Andrew Channels Dexter Pinion

Wherein I write some stuff that you may like to read. Or not, its up to you really.

September 05, 2005

Checking my file copies

I spent a fair part of the weekend rearranging the digital photo files on my hard drive. I moved from a single folder to a nice nested structure which organises the pictures by date. Before I delete the files from the original folder I wanted to ensure that I'd copied every one. So I wrote some code. Which I now present with a small request, how could I have done this better?

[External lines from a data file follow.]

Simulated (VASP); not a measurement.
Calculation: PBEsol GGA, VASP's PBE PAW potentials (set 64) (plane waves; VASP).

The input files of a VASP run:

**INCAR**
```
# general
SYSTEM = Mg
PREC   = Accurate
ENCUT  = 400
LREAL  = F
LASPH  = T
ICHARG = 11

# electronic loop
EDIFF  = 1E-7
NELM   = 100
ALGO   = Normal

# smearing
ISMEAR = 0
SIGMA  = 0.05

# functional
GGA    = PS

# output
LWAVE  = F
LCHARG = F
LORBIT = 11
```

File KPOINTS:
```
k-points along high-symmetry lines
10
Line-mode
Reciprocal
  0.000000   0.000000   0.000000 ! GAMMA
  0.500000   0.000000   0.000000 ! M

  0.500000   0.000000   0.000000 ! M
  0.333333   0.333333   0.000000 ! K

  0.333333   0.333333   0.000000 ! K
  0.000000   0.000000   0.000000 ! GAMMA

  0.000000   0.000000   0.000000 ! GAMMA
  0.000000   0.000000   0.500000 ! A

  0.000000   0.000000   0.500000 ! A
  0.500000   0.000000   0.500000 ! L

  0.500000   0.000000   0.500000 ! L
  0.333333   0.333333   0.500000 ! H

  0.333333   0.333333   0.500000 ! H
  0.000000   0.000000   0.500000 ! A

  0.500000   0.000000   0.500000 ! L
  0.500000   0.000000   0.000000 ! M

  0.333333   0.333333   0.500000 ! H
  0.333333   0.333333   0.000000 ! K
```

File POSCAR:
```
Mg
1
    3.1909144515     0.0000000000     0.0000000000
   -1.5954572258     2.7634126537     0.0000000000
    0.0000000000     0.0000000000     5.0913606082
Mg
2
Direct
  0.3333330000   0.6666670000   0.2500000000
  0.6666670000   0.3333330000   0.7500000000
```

By which I mean, more elegantly, efficiently or more readably, with the only constraint being that I'm not going to change the language it's written in. Answers in the comments please.

def check(directoryA, directoryB):
     "Check that every file in directoryA is present somewhere under directoryB"
     filelist = Set()
     for dirpath, dirname, filenames in os.walk(directoryB):
         for file in filenames:
            filelist.add(file)
    missing = []
    for file in os.listdir(directoryA):
        # find file under directoryB
         if not file.startswith('.') and file not in filelist:
             # print "%s is missing" % file
             missing.append(file)
    return missing

Posted by Andy Todd at September 05, 2005 07:17 PM

Comments

Sort of more elegant and sort of not: this is a bit untested but it should work.

def check(dirA,dirB):
  nested_files = [files for dp,dn,files in os.walk(dirB)
  files_in_B = [x for subseq in nested_files for x in subseq] # flatten list
  missing = [file for file in os.listdir(dirA) if file not in files_in_B]
  return missing

Posted by: Stuart Langridge on September 5, 2005 08:40 PM

(ah, oops, put the ] on the end of the "nested_files =" line)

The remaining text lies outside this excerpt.